This is more or less just a vent session for me. I’ve been starting to feel stressed again and so I thought maybe this couldn’t hurt.
I know where my stress is coming from.
My husband and I are buying a house and we’re most of the way through the process. We’re just waiting on the appraisal to close on the house.
Anyways, through most of this process I’ve been at the helm pretty hard. My husband has a stressful job which he’s not crazy about and so I’ve been trying to take on most of the weight of this. I’ve been the liason between us and the realtor, us and the lender, the lender and the realtor, etc. Basically all the planning for everything is going through me. Once we decided this was the house we wanted, I have pretty much done everything, other than sign my husband’s signature.
Its not that he doesn’t want to help, I just know that he has a lot of work stress and I want to protect him from the homebuying stress on top of everything else.

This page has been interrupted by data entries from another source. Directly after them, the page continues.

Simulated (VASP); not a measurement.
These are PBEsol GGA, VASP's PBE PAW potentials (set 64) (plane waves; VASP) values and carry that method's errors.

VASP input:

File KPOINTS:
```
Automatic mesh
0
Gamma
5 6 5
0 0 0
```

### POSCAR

I have done the budget and I know we can afford the closing costs, getting utilities on, appliances, etc. I think I’m more worried about the timing of everything, making appointments for the movers and trying to figure out how to get utilities turned on at the new house because I can’t find that information anywhere, and trying to figure out when would be best to tell our landlord we’re buying out of our lease, because the seller is going to miss their deadline to have the house built when it was supposed to be and by then it will be the middle of February at least, the landlord needs 30 days notice, etc. It just feels like a lot to coordinate in just a few weeks. Plus I need to figure out how much PTO I have to take time off from work to move when I don’t even know when we’re closing now because construction is taking longer than it should have.
So for the first time in a while I didn’t sleep well because I was worrying about all this. Does anyone have any suggestions on any of this? Has anyone been through this process before?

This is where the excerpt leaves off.